RedworkThis is a featured page

A pillowcase wishes us Guten Nacht in bright red embroidery. Flea markets offer doilies embroidered with butterflies or linen envelopes stitched with the shapes of a brush and comb. These images, sometimes fanciful (sleeping kittens or children’s nursery rhymes), sometimes serious (the Capitol or presidents’ faces), are called Turkey work or redwork—very unimpressive names for a craft craze that swept America between 1860 and 1930.

Named for a dye developed in the Middle East for use in Turkish carpets, Turkey red was bright, colorfast, and fade-proof. In the mid 19th century, groups of Germans immigrated to Pennsylvania—and their red embroidery came with them. The clean, spare look of this work, combined with its colorfast properties, brought instant popularity.

Whether in embroidery thread or piece goods (packaged dyes for home use came later), Turkey red held up to the rigors of 19th-century laundering, which involved strong lye soap and direct sunlight. It performed so well that housewives would not accept a substitute, even though Turkey-red thread cost three times as much as less-stable red threads. There are even jokes, circa 1880, of husbands being sent back to town to make an exchange because they had not purchased “genuine Turkey red.”

The 1876 Philadelphia Centennial Exhibition raised the profile of redwork (as it came to be known) even further. Work shown from the Royal School of Art Needlework in South Kensington, England, was so inspirational that ads for “Kensington School Designs” soon began to appear. Images included Kate Greenaway designs, Japanese fans, old blue china designs, and florals. Other patterns offered during that period were images from The Mikado and The Pirates of Penzance, operettas then at the height of their popularity in Europe.

Inspiration was as near as the local dry-goods store. A crafter selected a design from a folder or catalog containing hundreds of images. The clerk would transfer the design, using a perforated pattern and stamping ink, onto a piece of muslin or linen of a suitable size. These designs cost only a penny or two, thus generating another favorite name for this embroidery—penny squares. Originally, the embroidery was done on utilitarian items—towels, comb cases, shoe bags, pillows, doilies, splashers (used behind a sink or washbasin), and other home furnishings. The 1897 Sears, Roebuck & Co. catalog offered shoe pockets, laundry bags, pillow shams, and bibs ready for embroidering.

About 1880, penny squares became available in uniform sizes. This allowed for easy piecing into patchwork quilts. Inventive needleworkers transferred patterns from other sources as well, and created their own quilt patches. There are quilts that include images from Cuticura advertisements, Imperial Granum cereal, even the fish from a cod-liver oil ad. Pictures were as varied as the maker’s skill and imagination.
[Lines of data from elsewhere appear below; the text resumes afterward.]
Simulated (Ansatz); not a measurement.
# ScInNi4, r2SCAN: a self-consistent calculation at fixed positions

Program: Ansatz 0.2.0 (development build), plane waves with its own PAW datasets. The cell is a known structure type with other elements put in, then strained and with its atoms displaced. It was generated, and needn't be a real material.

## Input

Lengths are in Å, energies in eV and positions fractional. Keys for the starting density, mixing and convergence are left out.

Some quilts included original images representing the maker’s own life or that of someone close. Personal imagery was often mixed with commercially available squares. This makes dating early redwork quilts easier. No image was beyond the embroiderer’s needle. At the 1901 Pan-American Exposition, penny squares commemorating several of the exhibits were offered for sale. There are thousands of images available, from topics as specific as the fall of Babylon, a model dairy, an infant incubator, Cleopatra’s temple, and portraits of William McKinley to more mundane subjects like dogs, baskets of flowers, children playing, nursery rhyme or sunbonnet characters, days of the week, and state birds and flowers.

By about 1920, colorfast threads in all colors were available and the insistence on Turkey-red dye appears to have run its course. Patterns continued to be produced and sold into the 1930s, but demand for them was on the wane. By that time, manufactured blankets and feed-sack calicoes had become the bedding fabrics of choice. And with the introduction of sewing machines and mass-produced clothing, it became less important for children to learn needleworking skills.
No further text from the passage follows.